Cali' is correct... The valve is a schrader-type valve - just like those you use to fill your tires, only larger.
When you screw on the freon hose, take care - freon FREEZES when it expands (as in when it leaks out of a fitting rapidly) and can cause some skin freezing if you are not careful. Just find the fitting, and when you screw on the hose, commit to doing it. Don't over tighten the fitting, most of those lines are aluminum - finger tight is good - but make them snug.
Just so you know - you will still hear the "clicking" after adding the freon, just not as often. You may also feel a bit of surging when the air compressor kicks in. That is normal - as it robs the engine of some horsepower when it cycles on and off. The click is when the magnet starts and engages the air conditioning pump pulley - when it is not on, it just free wheels. Once air is called for, the magnet engages, and then the pump itself starts to pull, and compress the freon in the system. The click is the magnet engaging.
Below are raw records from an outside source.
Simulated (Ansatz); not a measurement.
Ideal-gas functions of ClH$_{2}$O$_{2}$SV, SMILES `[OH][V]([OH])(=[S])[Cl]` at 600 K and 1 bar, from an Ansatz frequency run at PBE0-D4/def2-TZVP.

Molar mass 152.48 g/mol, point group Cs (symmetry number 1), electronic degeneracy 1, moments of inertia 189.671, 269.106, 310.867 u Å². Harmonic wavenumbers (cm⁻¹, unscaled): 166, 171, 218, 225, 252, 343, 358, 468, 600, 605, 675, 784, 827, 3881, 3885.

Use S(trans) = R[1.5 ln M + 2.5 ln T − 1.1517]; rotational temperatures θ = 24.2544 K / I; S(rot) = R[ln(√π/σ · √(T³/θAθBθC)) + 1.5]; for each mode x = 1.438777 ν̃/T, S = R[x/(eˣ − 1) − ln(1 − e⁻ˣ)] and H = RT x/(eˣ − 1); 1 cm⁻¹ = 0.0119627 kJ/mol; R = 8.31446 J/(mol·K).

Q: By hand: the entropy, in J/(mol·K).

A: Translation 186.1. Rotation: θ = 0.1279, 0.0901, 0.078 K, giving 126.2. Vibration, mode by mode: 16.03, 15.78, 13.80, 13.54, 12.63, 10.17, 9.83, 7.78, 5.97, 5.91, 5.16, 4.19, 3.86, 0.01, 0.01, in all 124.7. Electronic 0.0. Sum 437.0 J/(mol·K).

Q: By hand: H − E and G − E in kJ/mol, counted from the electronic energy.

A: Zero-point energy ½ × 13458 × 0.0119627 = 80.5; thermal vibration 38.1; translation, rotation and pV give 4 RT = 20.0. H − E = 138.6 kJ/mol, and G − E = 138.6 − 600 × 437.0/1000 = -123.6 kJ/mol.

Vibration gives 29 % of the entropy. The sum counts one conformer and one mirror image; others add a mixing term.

BTW, air conditioning works by expansion of the freon gas. When freon expands it becomes cool. The compressor compresses the freon into a liquid at hgh pressure (the high line - which is smaller in diameter and goes from the pump through the dryer (a small canister) and then into the evaporator coil (in your heater box) where it expands, and cools. After the expansion, it is returned to the pump, through the condensor coil (that radiator thing located in the grill area of your truck) where it is compressed into a liquid again, to repeat the cycle. That, simply, is how air conditioning works.